Variability is a resource that pastoralists use

Saverio Krätli is the convenor of the Commission on Nomadic Peoples of the International Union of Anthropological and Ethnographic Sciences and editor of the journal, Nomadic Peoples. He undertook his PhD research on animal breeding and husbandry strategies among the WoDaabe pastoralists in Niger. He has since worked on pastoralism with many agencies, including arguing how pastoralists make use of variability and live off uncertainty.

In this short video, filmed at the PASTRES launch in May last year, he makes the case that pastoral systems can be seen like a ‘machine’ for making use of variability as a resource. The ‘machine’ involves many interconnected components, with knowledge embedded in each – animals, rangelands, institutions and so on. Perfected over many years, the ‘machine’ is brilliant at converting variability into useful outputs.

But conditions are changing. In order to keep the ‘machine’ functioning, when shocks are experienced or when elements of the machine are disassembled by policy interventions, pastoralists must invest new skills and develop new innovations. As conditions change, they may not always be in time, and the ‘machine’ may no longer function as well as it did.

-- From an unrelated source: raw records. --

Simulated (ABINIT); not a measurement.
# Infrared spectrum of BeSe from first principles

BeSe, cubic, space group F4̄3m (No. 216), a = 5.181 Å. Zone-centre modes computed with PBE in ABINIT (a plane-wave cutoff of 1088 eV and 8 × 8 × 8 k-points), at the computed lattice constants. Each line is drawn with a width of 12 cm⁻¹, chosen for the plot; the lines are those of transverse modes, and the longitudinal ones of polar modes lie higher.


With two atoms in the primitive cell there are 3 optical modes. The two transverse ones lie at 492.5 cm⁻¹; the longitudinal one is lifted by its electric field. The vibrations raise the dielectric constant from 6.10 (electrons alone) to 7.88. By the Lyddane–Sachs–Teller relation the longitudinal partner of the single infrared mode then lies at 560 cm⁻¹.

Saverio’s analogy helps us understand how the complex systems associated with pastoralism are geared to certain ends. Variability is central, and must be seen as a resource. He sees the PASTRES project contributing to both understandings of pastoral systems, extending our perspectives on living with and from uncertainty, but also closing the gap between theory and practice on the ground.

As he points out, it has been over 20 years since the presumed shift in paradigm on pastoral systems. Yet, too often policymakers and field practitioners are stuck in the old paradigm, thinking that variability is a problem, not a resource. Consistent concepts and languages are needed, which are in turn linked to took-kits that allow practitioners to translate the understandings of the new paradigm into practical action.

Certainly a big and important agenda for PASTRES!